In this post, we will learn how to drop unused level or levels of a factor variable in R. Sometimes, we may end up with a factor variable with un used levels after some data munging. Unused factor levels can sometime create issues while analyzing the data.
In this tutorial, we will show how to drop unused levels of a factor variable using two approaches: one using droplevels() function available in base R and the second using fct_drop() from forcats R package in tidyverse.
Let us load the packages needed.
library(tidyverse) library(palmerpenguins)
We will use Palmer Penguins data to show how to drop levels of a factor variable.

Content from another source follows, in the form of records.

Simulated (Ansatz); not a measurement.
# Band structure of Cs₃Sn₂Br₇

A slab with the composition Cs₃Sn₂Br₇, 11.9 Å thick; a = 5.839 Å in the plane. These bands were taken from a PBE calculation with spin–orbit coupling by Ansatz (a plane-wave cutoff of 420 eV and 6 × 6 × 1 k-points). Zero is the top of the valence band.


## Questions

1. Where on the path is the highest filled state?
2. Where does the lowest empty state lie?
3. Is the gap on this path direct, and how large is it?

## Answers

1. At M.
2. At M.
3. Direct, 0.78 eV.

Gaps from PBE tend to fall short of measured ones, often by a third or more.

penguins |>head() # A tibble: 6 × 8 species island bill_length_mm bill_depth_mm flipper_length_mm body_mass_g <fct> <fct> <dbl> <dbl> <int> <int> 1 Adelie Torgersen 39.1 18.7 181 3750 2 Adelie Torgersen 39.5 17.4 186 3800 3 Adelie Torgersen 40.3 18 195 3250 4 Adelie Torgersen NA NA NA NA 5 Adelie Torgersen 36.7 19.3 193 3450 6 Adelie Torgersen 39.3 20.6 190 3650
Levels of a factor variable
In R, factor datatype is a useful way to represent categorical data and it’s values can take unique levels or categories. We can use levels() function to find how many distinct values/levels are there in a factor variable. In the example below, the factor variable, species, has three levels or values.
levels(penguins$species) [1] "Adelie" "Chinstrap" "Gentoo"
A thing to notice about factor variable is that even after removing all the values to a specific level, the factor variable will still include the removed as one of its levels.
Let us see an example, by filtering out one of the levels from a factor variable. In the example below, we have remove data for the species “Gentoo” to create a new dataframe.
df <- penguins |> filter(species != "Gentoo")
If we check the levels of the species variable in the new dataframe, it will still include the removed level. And this may cause problems while analyzing the new dataframe.
levels(df$species) [1] "Adelie" "Chinstrap" "Gentoo"
droplevels() to Remove unused levels of a factor variable
One of the ways to remove the unused levels in a factor variable is to use droplevels() function available in base R.
We remove the unused levels using droplevels() function and then re-assign it as our new factor variable.
df$species <- droplevels(df$species)
Now, if we check the levels of the factor varible, we will correctly see that we have removed the unused levels.
levels(df$species) [1] "Adelie" "Chinstrap"
foccats’ fct_drop() to Remove unused levels of a factor variable
Another way to remove unused levels of a factor variable is to use tidyverse’ fct_drop() function from forcats R package.
Let us filter out the rows corresponding to one of the levels as before.
df2 <- penguins |> filter(species != "Chinstrap")
We can see that the dataframe has the unused levels.
levels(df2$species) [1] "Adelie" "Chinstrap" "Gentoo"
We can use fct_drop() to drop unused levels in the factor variable and update the factor variable using mutate() function.
df2 <- df2 |> mutate(species = fct_drop(species))
If we check the levels used now, it will show the levels that are used in the new dataframe as we wanted.
levels(df2$species) [1] "Adelie" "Gentoo"